In fairness to younger gamers, I find many old RPGs hard to get into now too. It's not graphics. It's not GUI. It's just I've seen it all before, as far as fantasy goes. Tolkien was the peak of fantasy; no game has ever captured the genre to the degree he made it, or to the degree Peter Jackson's film adaptations manifested it as cinema, and *generic fantasy setting #4055* can be laboriously dull by comparison. They rely on the afterglow of Tolkien, adding no life of their own. It's a lot to expect people to invest 40-80 hours into, when you realise there is nothing profound behind the wood housing that evokes the master's superior work. Many RPGs were not worth it back then, in the 1990s, either. It's just we didn't know better, and stuck with things thinking they would improve, as kids, with spare time, lacking experience in how commercial entertainment often wastes your time. Like 'prestige' television that drags 6 episodes worth of material across 6 seasons, RPGs overstay their welcome easily if they don't make their case quickly, and keep making it therein. We are wise to the JJ Abrams 'mystery box' method of nihilistically exploiting the audience, and turn it off quickly if it seems like that shit in game form. Ignoring Codex-beloved classics, we are talking about the other 98% of the genre here.

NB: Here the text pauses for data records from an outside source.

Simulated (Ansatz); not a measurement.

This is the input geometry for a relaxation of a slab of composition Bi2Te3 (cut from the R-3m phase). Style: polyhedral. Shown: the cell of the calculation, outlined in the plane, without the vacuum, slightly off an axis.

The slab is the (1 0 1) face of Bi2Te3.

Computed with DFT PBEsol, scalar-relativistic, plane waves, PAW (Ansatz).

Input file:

It's these generic 'Neverwinter Nights' tier games that modern RPGs are emulating too. Rather than trying to be exceptional experiences like 'Vampire: The Masquerade - Redemption' or 'Planescape: Torment', that actually add some energy into the system. Things like 'Solasta: Crown of the Magister' or 'Pillars of Eternity' are, for all their pretty production values, unexceptional.
Resident Evil 1, Dino Crisis 1, Tomb Raider 1, Star Wars: Dark Forces 1, Star Trek: Judgement Rites, Metroid Prime 1, Super Metroid, AvP 1, Doom 1, Thief 1, etc, don't suffer from this. Those games say what they mean, concisely, then leave while you still want more. They feel visceral and immediate. It's an RPG specific thing. Incidentally, you can believe you are killing hundreds in Doom; it's you aiming, after all; with some luck, one guy could massacre a horde one-by-one, with a gun. In an RPG, the logistics of what you are doing sometimes become absurd.